MIAMI (CBSMiami) – Last year rents dropped in Downtown Miami for the first time in years.
Now the same thing may soon be happening, if not already, for home prices.
One of the leading indicators of trouble is brewing is foreclosures.
A new report out this week shows they are rising. More foreclosures and distressed properties often mean more pressure on prices.
In March of 2017, we met Jill Hornik, a renter, who noticed her rent was declining.
“To live in Brickell, I think, it’s better to be a renter at this point. It’s my belief,” Hornik told CBS4.
Now, more than a year later, she continues to be right. Rents continue to drop.
Real estate broker Peter Zalewski predicted first it would be the rents.
Now he’s calling for falling condo prices. Simply put there is excess supply and not enough demand.
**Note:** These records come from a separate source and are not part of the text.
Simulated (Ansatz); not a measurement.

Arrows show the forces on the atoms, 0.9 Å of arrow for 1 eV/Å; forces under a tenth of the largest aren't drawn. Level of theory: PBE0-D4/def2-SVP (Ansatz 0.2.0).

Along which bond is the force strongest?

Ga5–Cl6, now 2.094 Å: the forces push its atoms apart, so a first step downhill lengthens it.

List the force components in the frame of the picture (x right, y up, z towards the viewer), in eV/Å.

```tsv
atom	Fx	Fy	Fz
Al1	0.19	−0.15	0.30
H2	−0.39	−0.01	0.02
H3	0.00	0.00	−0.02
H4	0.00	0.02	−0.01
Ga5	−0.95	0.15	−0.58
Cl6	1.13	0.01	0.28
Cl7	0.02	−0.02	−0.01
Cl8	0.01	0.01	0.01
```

“What has happened is a competition. A race to the bottom by landlords who need to fill up their space and hopefully cover their expense. As this occurs some people no longer have the opportunity to rent it, because the rent will not cover the monthly expense, so what do they do? They list the property for sale,” Zalewski said.
Quickly Miami-Dade has accumulated twice the amount of homes for sale then neighboring Broward.
Add in years of rising prices and interest rates climbing, buyers are not buying the way they used too.
Newly released data from ATTOM data solutions, which tracks property trends, shows some of those unsold homes are now becoming foreclosures.
ATTOM put out a graphic of the United States. You can see summer has not been kind to the South, where foreclosure activity has been increasing the most.
A closer look shows massive spikes in foreclosures compared to a year ago in Indianapolis, Houston, and Detroit. But perhaps the most alarming news is that several cities in Florida are seeing increases.
For the month of July, four cities saw significant upticks in new foreclosure filings.
- Jacksonville at 81%
- Cape Coral at 59%
- Orlando at 41%
- South Florida at 29%
Zalewski says he expects this trend to continue. The first victims are likely speculators.
As the prices drop homeowners who bought more home than they could afford would be next. In other words, change is coming.
“If you are a buyer, sit tight and get ready to pull the trigger. And take advantage. If you are a seller, better figure out what you are going to do. You either sell now or get a renter and you act very nicely to that renter. Make sure they stay in place and don’t try to raise the rent because chances are you are not going to get it,” Zalewski said.
He does not believe this housing correction will be as significant as we saw roughly a decade ago.
Zalewski believes the ones holding the bag, taking significant losses, will be investors and not banks.
What remains to be seen is how far the correction will go.
As condo developers stop building, everyone in and around the buildings can be affected.
Zalewski points out it is less work for construction workers, furniture stores, installers, delivery drivers and on and on.
Without work, the decline in an urban core can quickly move outward, as homeowners struggle to cover mortgages or rents.
Add in uncertainty in the stock market, currently on its longest bull run in history, could create a difficult marketplace ahead.
Experts will remind you thought that real estate, of course, is always a local. A good gauge of what is happening in your area is inventory. How long it would take to sell every home in your area?
In Miami-Dade, there is roughly a year of inventory. In Broward, it’s half that, 6 months.
Moreover, 6 months is considered a healthy market by most real estate standards.
It means good news for Broward sellers and buyers. It could mean challenging days are ahead for sellers in Miami-Dade.